The Culture of the New Zealand Māori

The Māori arrived in New Zealand in around 950AD and are the tangata whenua (indigenous people) of the country.  They travelled from east Polynesia to New Zealand on canoes, bringing with them animals and new foods, such as sweet potatoes.  When you arrive in New Zealand, you’ll immediately notice that many of the town names are in the Māori language.

Māori Language
When the Europeans arrived in New Zealand, the Māori language – te reo Māori – was obviously the predominant language in the country.  This language is closely related to Tahitian and Hawaiian.   As the country became more populated with Europeans, the Māori language was only spoken in their own communities, even though in the early days, traders had to learn the language in order to do business with the Māori.

Amidst fears that this language was going to be lost forever, there were major government and other initiatives to save it during the 1980s.  Today, around 125,000 Māoris can speak and understand the language and it’s one of New Zealand’s official languages, together with English and sign language.

Māori Traditions
As te reo was not a written language, the legends and songs of the indigenous people of New Zealand were passed on orally or as carvings in homes.
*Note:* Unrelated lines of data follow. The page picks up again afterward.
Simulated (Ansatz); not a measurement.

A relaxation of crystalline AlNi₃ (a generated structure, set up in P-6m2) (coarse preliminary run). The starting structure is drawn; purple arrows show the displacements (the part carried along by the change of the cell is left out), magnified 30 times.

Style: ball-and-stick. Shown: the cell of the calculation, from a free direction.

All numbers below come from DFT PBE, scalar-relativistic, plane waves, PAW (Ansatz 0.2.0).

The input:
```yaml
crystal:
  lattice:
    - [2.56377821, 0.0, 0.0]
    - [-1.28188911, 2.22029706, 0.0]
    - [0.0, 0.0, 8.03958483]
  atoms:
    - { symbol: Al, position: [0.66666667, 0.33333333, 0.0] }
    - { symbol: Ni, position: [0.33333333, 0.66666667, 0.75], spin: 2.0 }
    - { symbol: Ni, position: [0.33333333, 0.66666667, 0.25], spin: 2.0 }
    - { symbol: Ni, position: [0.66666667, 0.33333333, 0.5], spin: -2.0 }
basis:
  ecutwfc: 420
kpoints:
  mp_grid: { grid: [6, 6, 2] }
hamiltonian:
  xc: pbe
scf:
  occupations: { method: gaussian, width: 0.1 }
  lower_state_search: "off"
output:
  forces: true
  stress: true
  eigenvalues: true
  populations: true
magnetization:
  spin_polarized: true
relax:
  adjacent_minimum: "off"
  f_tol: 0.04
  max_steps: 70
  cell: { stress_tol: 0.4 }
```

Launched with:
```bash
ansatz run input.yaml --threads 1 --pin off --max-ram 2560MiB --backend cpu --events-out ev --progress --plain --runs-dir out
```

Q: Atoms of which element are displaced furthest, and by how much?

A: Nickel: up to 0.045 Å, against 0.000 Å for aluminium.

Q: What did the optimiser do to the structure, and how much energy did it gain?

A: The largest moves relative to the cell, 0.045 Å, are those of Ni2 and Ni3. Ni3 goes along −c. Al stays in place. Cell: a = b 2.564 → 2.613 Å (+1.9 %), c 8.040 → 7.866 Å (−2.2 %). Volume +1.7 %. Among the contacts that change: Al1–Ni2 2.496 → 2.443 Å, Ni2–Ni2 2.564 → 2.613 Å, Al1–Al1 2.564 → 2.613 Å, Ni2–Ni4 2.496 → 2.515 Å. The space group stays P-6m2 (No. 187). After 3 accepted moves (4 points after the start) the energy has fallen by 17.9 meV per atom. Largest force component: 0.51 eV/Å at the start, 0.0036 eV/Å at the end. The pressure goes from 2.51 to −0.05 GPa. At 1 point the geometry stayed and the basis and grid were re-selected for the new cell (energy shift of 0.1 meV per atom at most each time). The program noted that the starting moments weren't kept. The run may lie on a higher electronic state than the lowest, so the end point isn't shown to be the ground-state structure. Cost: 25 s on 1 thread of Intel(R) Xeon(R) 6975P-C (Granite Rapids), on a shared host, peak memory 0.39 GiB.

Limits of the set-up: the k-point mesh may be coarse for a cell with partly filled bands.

Haka – the haka is the Māori war dance, performed before fighting with neighbouring tribes. Today, it’s performed before important sports matches, such as an All Blacks rugby game or at prestigious events.  Dance is an important part of life for Māori, each movement and facial expression tells part of a story.

Powhiri – the traditional Māori greeting is a pressing of noses rather than a kiss.

Moko – Moko are tattoos which are usually full-face tattoos for men and restricted to the nostils, chin and upper lip on women. Today, many men are opting to receive their moko in order to preserve this part of their culture.

Hangi – hangi is the Māori traditional way of cooking. It’s basically a fire pit in the ground which is covered with cabbage leaves or watercress to prevent the food from burning. A basket containing meat and perhaps potatoes or sweet potatoes is placed on top of the leaves and traditionally covered with flax.  Soil is then sprinkled on top to keep the heat in.  The food is then left to cook for around three hours.  This style of cooking is popular with all New Zealands.

Maraes – the maraes is similar to the Roman forum and is an area where people meet. The maraes has a meeting house (wharenui) and a dining room (wharekai) where social, cultural and spiritual matters can be discussed and enjoyed.

Māori Family
Māori were exceptionally skilled hunters and gatherers and fishermen.  They were also talented weavers and produced intricate carvings.  Māori social structure revolves around family – whānau – and this includes extended family. The family or whanau, is part of a subtribe or hapū, which in turn is a member of an iwi or main tribe.  Many Māori still live with extended family, sometimes with three generations living in one home.